In particular, the American auto manufacturers abused their political power to escape proper regulation. They also refused to position themselves for a future with higher energy costs - and don't tell me you didn't see it coming.

Additionally, one can make the case that rescuing the automakers would amount to protectionism.

Indeed, Tom Friedman, writing for the NY Times, seems of half a mind to let them fail.

Not every automaker is at death’s door. Look at this article that ran two weeks ago on autochannel.com: “ALLISTON, Ontario, Canada — Honda of Canada Mfg. officially opened its newest investment in Canada — a state-of-the art $154 million engine plant. The new facility will produce 200,000 fuel-efficient four-cylinder engines annually for Civic production in response to growing North American demand for vehicles that provide excellent fuel economy.”

The blame for this travesty not only belongs to the auto executives, but must be shared equally with the entire Michigan delegation in the House and Senate, virtually all of whom, year after year, voted however the Detroit automakers and unions instructed them to vote. That shielded General Motors, Ford and Chrysler from environmental concerns, mileage concerns and the full impact of global competition that could have forced Detroit to adapt long ago.

Indeed, if and when they do have to bury Detroit, I hope that all the current and past representatives and senators from Michigan have to serve as pallbearers. And no one has earned the “honor” of chief pallbearer more than the Michigan Representative John Dingell, the chairman of the House Energy and Commerce Committee who is more responsible for protecting Detroit to death than any single legislator.
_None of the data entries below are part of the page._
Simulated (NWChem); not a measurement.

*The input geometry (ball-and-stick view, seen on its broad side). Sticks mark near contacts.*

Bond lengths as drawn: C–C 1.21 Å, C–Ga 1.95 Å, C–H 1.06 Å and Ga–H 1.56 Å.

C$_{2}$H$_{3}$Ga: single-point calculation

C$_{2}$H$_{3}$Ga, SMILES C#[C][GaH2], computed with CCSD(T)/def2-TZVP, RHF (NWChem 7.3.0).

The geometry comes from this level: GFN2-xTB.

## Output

In the end, Friedman says to nationalize them.

“In return for any direct government aid,” he wrote, “the board and the management [of G.M.] should go. Shareholders should lose their paltry remaining equity. And a government-appointed receiver — someone hard-nosed and nonpolitical — should have broad power to revamp G.M. with a viable business plan and return it to a private operation as soon as possible. That will mean tearing up existing contracts with unions, dealers and suppliers, closing some operations and selling others and downsizing the company ... Giving G.M. a blank check — which the company and the United Auto Workers union badly want, and which Washington will be tempted to grant — would be an enormous mistake.”


I'm not averse to temporary nationalization, unlike small-government conservatives. However, the fact remains that it will be organizationally challenging to oversee the entire auto industry. Congress has a finite amount of time, energy and attention. The financial rescue plan included oversight provisions for the Treasury, but these haven't been put together yet. Assembling enough people with the appropriate skill set takes time, energy and money. Then you have to consider their recommendations and act on them. I'd consider nationalization to be entirely appropriate here, but the government may be biting off more than it can chew, in terms of organizational capacity.

Additionally, there is the question of whether it will actually be possible to restructure the automakers into a sustainable business. Perhaps the North American market isn't large enough for 3 domestic automakers on top of all the foreign ones. I've previously said that at least one of the Big 3 should go bankrupt, and if the government stepped in I would like them to downsize the combined operation significantly - only I'm sure the UAW would go berserk. I have no sympathy for the predicament they stupidly put themselves in. However, I have sympathy for the predicament of workers who will be out of a job, and I consider organized labor to be a critical counterbalance to big business and its political power.

As the Morningstar video I linked above says, the estimated total costs to the US of allowing the Big 3 to go under would be on the order of $370 billion. I believe that figure includes costs to all of society (government and individuals). I believe it includes lost tax receipts and personal income, and additional government expenditures for unemployment insurance and health care. That is a lot of money. The financial rescue package of $700 billion drew tremendous anger, and that is not an expenditure, it is an outlay (much of it should be recovered in time).

It would be nice if the automakers waited until after the recession to go bankrupt. As it is, it looks like the US government will have no choice but to organize some sort of assistance. My opinion is that if they make it a straight loan, the companies will squander the money anyway. The US would be best of if it nationalized or semi-nationalized the automakers akin to what it did with AIG. My preference would be to place them in conservatorship, meaning that the unsustainable operations will be wound down in a controlled fashion. A lot of their international operations are profitable and these can be sold or retained. Of course, nationalization brings its own risks as I discussed above.

1 comment:

W said...

Greetings, and thanks for that proposal. You obviously put a lot of thought into it.

I did forget to mention that 1 in 10 Americans have some economic relationship to the auto industry. I believe that was mentioned in an NY Times article today.

However, I disagree with your proposal. I do not think that enough Americans would be able to buy new cars. They would not only have to sell their vouchers, they'd also have to sell their old vehicles. You neglect to consider who would buy the old vehicles. Dealers already have a surplus of SUVs which aren't moving. Who would buy them?

Your proposal would only affect those Americans who want to upgrade to a new, more fuel-efficient vehicle, but are unable to do so. Do you have numbers on how many people this is? Do you have an estimated fuel savings?

I seriously doubt this would get as much money moving through the economy as you're thinking. Additionally, I'm presuming the Federal Reserve would have to issue new currency to pay for this, devaluing existing currency. That, or the Treasury would have to auction more bonds, adding to the national debt.